Big Banks Lending to Small Businesses Highest Ever

Big banks are granting more loans to small businesses these days. In fact, the loan approval rates at big banks and institutional lenders improved to all-time highs in September 2016, up 23.4%, reports the most recent Biz2Credit Small Business Lending Index. However, the approval rates at small banks, alternative lenders, and credit unions all dropped in the last month to 48.7%.

Biz2Credit analyzed loan requests ranging from $25,000 to $3 million from companies in business more than two years with an average credit score above 680. The results are based on data submitted by more than 1,000 small business owners who applied for funding on Biz2Credit’s online lending platform, which connects business borrowers and lenders.

Over the past decade, reports have shown small business owners and upstarts have been hard pressed to get commercial loans, with 68% of small businesses looking for loans of $250,000 or less and 50% of small businesses looking for loans that are less than $100,000. Many traditional lenders have retreated from providing these smaller loans and have instead opted to serve those seeking $1 million or more for their business needs.

Big Banks vs. Small Lenders


According to Rohit Arora, CEO and co-founder of Biz2Credit, “the Federal Reserve failed to increase the interest rates that banks and other lending institutions were hoping for.”  To that end, “many banks are lagging behind in their loan goals for 2016. They must close more deals to meet those numbers.”

He added in a released statement, “Not enough small banks are digitizing their loan approval process and that is holding them behind. An interest rate increase would seemingly benefit small banks because right now conventional loan rates are actually lower than SBA-backed loans and that is resulting in a lower volume of loan requests for this category of lenders.”

Alternative Lending Resources


Alternative lenders also experienced a decrease in loan approval rates, Arora explained. “Alternative lenders have lost much of the competitive advantage they held for so long. As other categories of lenders offer better terms and financing just as quickly, we will see alternative lenders continue to lose market share in loan volume.”
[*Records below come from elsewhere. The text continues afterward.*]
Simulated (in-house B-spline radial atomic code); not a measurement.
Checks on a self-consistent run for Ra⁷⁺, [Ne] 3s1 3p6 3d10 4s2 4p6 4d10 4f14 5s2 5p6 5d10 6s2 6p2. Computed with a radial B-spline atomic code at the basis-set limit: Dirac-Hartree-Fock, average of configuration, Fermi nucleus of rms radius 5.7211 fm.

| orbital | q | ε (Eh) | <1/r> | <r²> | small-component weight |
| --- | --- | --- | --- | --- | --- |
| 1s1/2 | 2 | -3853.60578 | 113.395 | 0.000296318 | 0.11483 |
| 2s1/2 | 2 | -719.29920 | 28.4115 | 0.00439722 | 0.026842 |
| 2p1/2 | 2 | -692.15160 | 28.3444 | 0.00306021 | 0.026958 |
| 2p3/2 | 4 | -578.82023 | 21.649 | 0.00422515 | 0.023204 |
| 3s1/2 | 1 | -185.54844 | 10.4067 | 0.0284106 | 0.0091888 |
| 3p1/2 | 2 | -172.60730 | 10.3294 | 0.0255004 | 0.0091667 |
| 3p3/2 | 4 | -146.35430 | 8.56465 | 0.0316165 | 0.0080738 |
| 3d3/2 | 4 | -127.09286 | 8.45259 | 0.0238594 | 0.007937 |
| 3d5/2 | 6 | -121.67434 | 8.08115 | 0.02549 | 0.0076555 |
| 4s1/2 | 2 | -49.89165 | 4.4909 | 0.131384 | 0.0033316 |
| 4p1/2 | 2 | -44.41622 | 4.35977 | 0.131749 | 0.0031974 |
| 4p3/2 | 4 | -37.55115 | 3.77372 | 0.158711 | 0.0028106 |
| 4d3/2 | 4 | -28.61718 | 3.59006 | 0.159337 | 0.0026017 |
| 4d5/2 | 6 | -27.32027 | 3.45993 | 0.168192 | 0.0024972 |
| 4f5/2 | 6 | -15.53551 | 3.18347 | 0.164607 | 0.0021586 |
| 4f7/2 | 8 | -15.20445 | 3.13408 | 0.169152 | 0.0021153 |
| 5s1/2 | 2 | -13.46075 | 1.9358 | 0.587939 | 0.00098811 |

Still, alternative lenders have proven to be viable resources for minority- and women-owned businesses seeking seed funds or working capital. This includes Accion, a nonprofit microlender that specializes in small business loans. Although Accion’s loan amounts and minimum requirements vary by state, typically amounts range from $10,000 to $100,000 and you need a minimum credit score of 575, sufficient cash flow, and proof of income. OnDeck offers fixed-rate loans of between $5,000 and $250,000; to qualify, you need a minimum credit score of 500, annual revenue of at least $100,000, and business operations of at least one year. Kabbage offers small businesses lines of credit of between $2,000 and $100,000. Each time you draw against your line of credit, you have six or 12 months to pay that money off. But instead of paying interest, you pay fees between 1% and 12% each month.